Once the installation is complete, the MySQL server should be started automatically. You can quickly check its current status via systemd:

sudo service mysql status

Which should provide an output like the following:

● mysql.service - MySQL Community Server
   Loaded: loaded (/lib/systemd/system/mysql.service; enabled; vendor preset: enabled)
   Active: active (running) since Tue 2019-10-08 14:37:38 PDT; 2 weeks 5 days ago
 Main PID: 2028 (mysqld)
    Tasks: 28 (limit: 4915)
   CGroup: /system.slice/mysql.service
           └─2028 /usr/sbin/mysqld --daemonize --pid-file=/run/mysqld/mysqld.pid
 Oct 08 14:37:36 db.example.org systemd[1]: Starting MySQL Community Server...
Oct 08 14:37:38 db.example.org systemd[1]: Started MySQL Community Server.

The network status of the MySQL service can also be checked by running the ss command at the terminal prompt:

sudo ss -tap | grep mysql

When you run this command, you should see something similar to the following:

LISTEN    0         151              127.0.0.1:mysql             0.0.0.0:*       users:(("mysqld",pid=149190,fd=29))
LISTEN    0         70                       *:33060                   *:*       users:(("mysqld",pid=149190,fd=32))

If the server is not running correctly, you can type the following command to start it:

sudo service mysql restart

A good starting point for troubleshooting problems is the systemd journal, which can be accessed from the terminal prompt with this command:

sudo journalctl -u mysql

Configure MySQL

You can edit the files in /etc/mysql/ to configure the basic settings – log file, port number, etc. For example, to configure MySQL to listen for connections from network hosts, in the file /etc/mysql/mysql.conf.d/mysqld.cnf, change the bind-address directive to the server’s IP address:

bind-address            = 192.168.0.5

Note:
Replace 192.168.0.5 with the appropriate address, which can be determined via the ip address show command.

After making a configuration change, the MySQL daemon will need to be restarted with the following command:

sudo systemctl restart mysql.service

Database engines

Whilst the default configuration of MySQL provided by the Ubuntu packages is perfectly functional and performs well there are things you may wish to consider before you proceed.

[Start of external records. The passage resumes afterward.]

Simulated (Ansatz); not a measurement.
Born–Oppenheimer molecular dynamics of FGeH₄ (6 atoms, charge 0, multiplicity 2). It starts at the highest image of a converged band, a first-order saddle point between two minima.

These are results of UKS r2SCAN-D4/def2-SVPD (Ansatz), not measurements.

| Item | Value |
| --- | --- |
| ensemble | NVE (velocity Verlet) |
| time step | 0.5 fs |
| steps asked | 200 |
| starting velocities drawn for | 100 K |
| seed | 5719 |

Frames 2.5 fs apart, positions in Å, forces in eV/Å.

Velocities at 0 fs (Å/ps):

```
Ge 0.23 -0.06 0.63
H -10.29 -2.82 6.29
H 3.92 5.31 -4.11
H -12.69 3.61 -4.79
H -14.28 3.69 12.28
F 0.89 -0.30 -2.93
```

MySQL is designed to allow data to be stored in different ways. These methods are referred to as either database or storage engines. There are two main storage engines that you’ll be interested in: InnoDB and MyISAM. Storage engines are transparent to the end user. MySQL will handle things differently under the surface, but regardless of which storage engine is in use, you will interact with the database in the same way.

Each engine has its own advantages and disadvantages.

While it is possible (and may be advantageous) to mix and match database engines on a table level, doing so reduces the effectiveness of the performance tuning you can do as you’ll be splitting the resources between two engines instead of dedicating them to one.

InnoDB

As of MySQL 5.5, InnoDB is the default engine, and is highly recommended over MyISAM unless you have specific needs for features unique to that engine.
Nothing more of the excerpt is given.